For switching, I use an Inter-Tech ST-7214 PCIe card (https://www.inter-tech.de/produktdetails-198/ST-7214_EN.html), which features 2x RJ-45 100/1000/10GBase-T based on an Intel X540 chipset.
The card is hooked up to an Zyxel XGS1250 10G port.
On the same switch, I am running my Unraid server, connected via a 2.5G NIC.

Here is my problem: when I run an iperf3 on the same (VLAN) subnet directly to the FW, I only achieve around 750-800Mbit/s throughput (even with -P 5 flag)
Opnsense and the switch both report 10G full-duplex for the connection. The switch and Unraid both report 2.5G full-duplex for their connection.
IPS/IDS is turned off, Crowdsec is running, but even turning it off does not improve performance.
CRC, TSO, and LRO offload are all turned off.

I am aware, that the board has a RTL8111H NIC and I know of the problems of FreeBSD with Realtek, but this NIC is only hooked up to WAN and should therefore not be part of the problem.
I am aware, that the CPU might not be powerful enough for full 10G, but at the same time, Topton sells a box with 4x2.5G with the same CPU (https://www.servethehome.com/topton-intel-j4125-4x-i225-fanless-virtualized-firewall-appliance-review-pfsense-opnsense-proxmox-ve/)

I am now wondering, how to investigate further.

That is quite easy to explain:

1. Never measure speed to/from the OpnSense itself. This is known to give bad results. Instead, measure routed speeds through OpnSense.

2. The J4125 is a quite limited platform that has only 6 PCIe 2.0 lanes (see https://www.intel.de/content/www/de/de/products/sku/197305/intel-celeron-processor-j4125-4m-cache-up-to-2-70-ghz/specifications.html)

3. On your motherboard, most of these lanes are attached to peripherals, as the board is a general purpose board, leaving only 2 PCIe 2.0 lanes available on your (mechanical) PCIe x16 slot (see https://www.asrock.com/MB/Intel/J4125B-ITX/#Specification). This is different in specific firewall units where most of the lanes are assigned to the NICs.

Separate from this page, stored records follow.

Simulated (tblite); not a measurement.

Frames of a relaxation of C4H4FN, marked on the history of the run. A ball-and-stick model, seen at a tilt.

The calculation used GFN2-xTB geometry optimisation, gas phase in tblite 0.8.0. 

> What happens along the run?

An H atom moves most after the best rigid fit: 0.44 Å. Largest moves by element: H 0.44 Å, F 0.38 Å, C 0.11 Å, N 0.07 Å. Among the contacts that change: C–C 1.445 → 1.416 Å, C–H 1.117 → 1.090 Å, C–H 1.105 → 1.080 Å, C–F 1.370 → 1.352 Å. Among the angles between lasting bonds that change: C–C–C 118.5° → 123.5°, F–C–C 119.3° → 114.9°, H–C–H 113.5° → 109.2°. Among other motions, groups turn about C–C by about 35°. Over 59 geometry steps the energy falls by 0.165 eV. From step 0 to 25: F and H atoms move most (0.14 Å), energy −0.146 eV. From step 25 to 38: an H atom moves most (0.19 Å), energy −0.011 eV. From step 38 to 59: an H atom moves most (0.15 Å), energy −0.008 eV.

4. Your NIC is a PCIe 2.1 x8 adapter which has two PHYs attached (see https://www.inter-tech.de/produktdetails-198/ST-7214_EN.html). While PCIe is capable of handling any combination of standards and number of lanes, matter-of-fact you are limiting both your PHYs to PCIe 2.0 x1, which is 500 MByte/s (see https://www.elektronik-kompendium.de/sites/com/0904051.htm).

So, with some added overhead, your observed results are to be expected. Your hardware is also not suited to the task at hand, mainly because not all J4125 platforms are architecturally equivalent. You will never get more speed than 5000 MBit/s.

That being said, J4125 is also limited by processing power plus newer CPUs even have more PCIe lanes and newer, faster standards (e.g. N5105: PCIe 3.0 x8). You should use X550 based adapters in that case, because X540 limits you to PCIe 2.0 anyway.
Intel N100, 4 x I226-V, 16 GByte, 256 GByte NVME, ZTE F6005

1100 down / 770 up, Bufferbloat A

That is a great rundown at totally makes sense!

I was coming from an Intel NUC Ghost Canyon i5, that I got for cheap and wanted to decrease power draw.
Thank you for the thorough investigation. Maybe, I am still in the return window. Then I will upgrade my hardware.
Apparently I was just fooled by the PCIe x16 and did not bother to check, how many of them are actually wired.

The cheapest replacement board probably is the Biostar B450NH with the cheapest boxed AM4 socket CPU AMD Ryzen 5 4500.

That's ~160 EUR.

And by that, needing an additional graphics card? Buy a 4600G instead or even a 5600G. For the board, I would look for something with an Intel NIC because of better support.

However, you also need DDR-DIMM instead of SODIMM, so cannot repurpose that. All in all you are looking at a price where a quiet chinese specialized firewall box with 4x I226V costs the same at 1/3 the power consumption. If your server has only 2.5 GBit/s anyway, I would do just that.
Intel N100, 4 x I226-V, 16 GByte, 256 GByte NVME, ZTE F6005

1100 down / 770 up, Bufferbloat A

Thank you again for your input!

I was still in the return window and I thought about futureproofing. So I went with the AMD 4350G Pro on a Fatal1ty B450 Gaming-ITX/ac (https://www.asrock.com/mb/AMD/Fatal1ty%20B450%20Gaming-ITXac/index.de.asp#Specification)

I installed it today and... I'm still kind of underwhelmed: I was running and iperf through the Firewall with 2 2.5G NICs on both ends and I maxed out at ~1.6/1.7G.
Better than before obviously, but far from wire speed.
What am I missing?
The board runs PCIe 3.0x16 with Renoir chips and no bifurcation is active, 10GbaseT is reported by the switch and the FW.

Am I missing something again?

EDIT: I still had DIMMs flying around and threw them in, so the upgrade was not too expensive.

My best bet would be that it is the switch:

https://community.zyxel.com/en/discussion/14072/xgs1250-12-very-slow

https://community.zyxel.com/en/discussion/10854/xgs1250-12-very-very-very-slow

Also I assume the X540 not being able to negotiate down to 2.5G could be a problem by overwhelming the switch from converting 10G to 2.5G.

Wow, thanks again. I never thought of that.
This would definitely make sense - the switch is also placed in a rather airflow-constricted cabinet, so I guess that would contribute to it.

Great that basically my whole setup has some issues. At least I think I can stay with the new board + CPU now.
I will monitor it a bit and then see how it goes.

Thanks again. If I find anything new, I'll update.


This switch looks very promising and is about the same price range: https://mikrotik.com/product/crs310_8g_2s_in

But I can't guarantee it will solve all the problems. You could connect the X540 with DAC.